Egypt’s CIB: Transfers abroad well below estimates

Egypt's Commercial International Bank (CIB) said on Tuesday the amount of money its clients transferred abroad because of political unrest was only 25 percent of what it had been preparing for.

Banks had been bracing for huge transfers as foreign investors and Egyptian businessmen fled from the political uncertainty that has gripped Egypt since anti-government protests erupted on 25 January.

Traders said investors transferred hundreds of millions of dollars out of the country on 26 and 27 January, prompting the central bank to shut the country's banks for a full week.

The central bank has once again closed banks following a series of strikes by workers angered by low wages and poor working conditions and emboldened by the ousting of President Hosni Mubarak on Friday.

"The transfers abroad were way below our forecasts and expectations. They were only around 25 percent of our early estimates," CIB Chairman Hisham Ezz El Arab told Reuters, without giving figures.

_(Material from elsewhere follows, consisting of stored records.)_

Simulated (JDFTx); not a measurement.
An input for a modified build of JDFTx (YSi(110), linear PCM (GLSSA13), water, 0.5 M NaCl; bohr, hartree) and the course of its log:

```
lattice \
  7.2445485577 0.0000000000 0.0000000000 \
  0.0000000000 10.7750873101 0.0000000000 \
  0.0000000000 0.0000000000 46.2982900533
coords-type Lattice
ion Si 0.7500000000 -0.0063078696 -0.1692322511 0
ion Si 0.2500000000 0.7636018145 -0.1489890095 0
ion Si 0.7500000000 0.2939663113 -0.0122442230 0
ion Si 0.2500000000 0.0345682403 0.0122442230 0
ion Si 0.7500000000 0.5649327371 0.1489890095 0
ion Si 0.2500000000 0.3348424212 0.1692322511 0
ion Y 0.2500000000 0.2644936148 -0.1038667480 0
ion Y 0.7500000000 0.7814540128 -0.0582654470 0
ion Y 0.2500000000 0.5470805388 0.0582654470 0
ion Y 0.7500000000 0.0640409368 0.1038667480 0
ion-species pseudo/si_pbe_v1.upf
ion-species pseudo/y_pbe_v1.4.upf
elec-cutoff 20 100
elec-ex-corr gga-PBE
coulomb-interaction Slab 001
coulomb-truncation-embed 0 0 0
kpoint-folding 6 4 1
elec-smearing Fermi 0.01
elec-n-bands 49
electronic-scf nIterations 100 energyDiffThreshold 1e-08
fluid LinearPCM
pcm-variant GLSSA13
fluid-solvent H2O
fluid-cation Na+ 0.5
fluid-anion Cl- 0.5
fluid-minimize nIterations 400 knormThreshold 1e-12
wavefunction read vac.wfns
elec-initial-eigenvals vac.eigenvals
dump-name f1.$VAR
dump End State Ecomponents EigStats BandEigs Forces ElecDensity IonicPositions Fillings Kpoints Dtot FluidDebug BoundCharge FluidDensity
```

Currency traders said more capital flight could be coming once the country's stock exchange reopens after having been closed since 27 January.

"I think this news on transfers should be taken with a pinch of salt, since the bourse has been closed since the beginning of the crisis," a currency trader based outside of Egypt said.

Ezz El Arab said the central bank had not put pressure on his bank to buy treasury bills at auctions over the last two weeks. Analysts had expected that Egypt's political unrest would dampen demand for T-bills.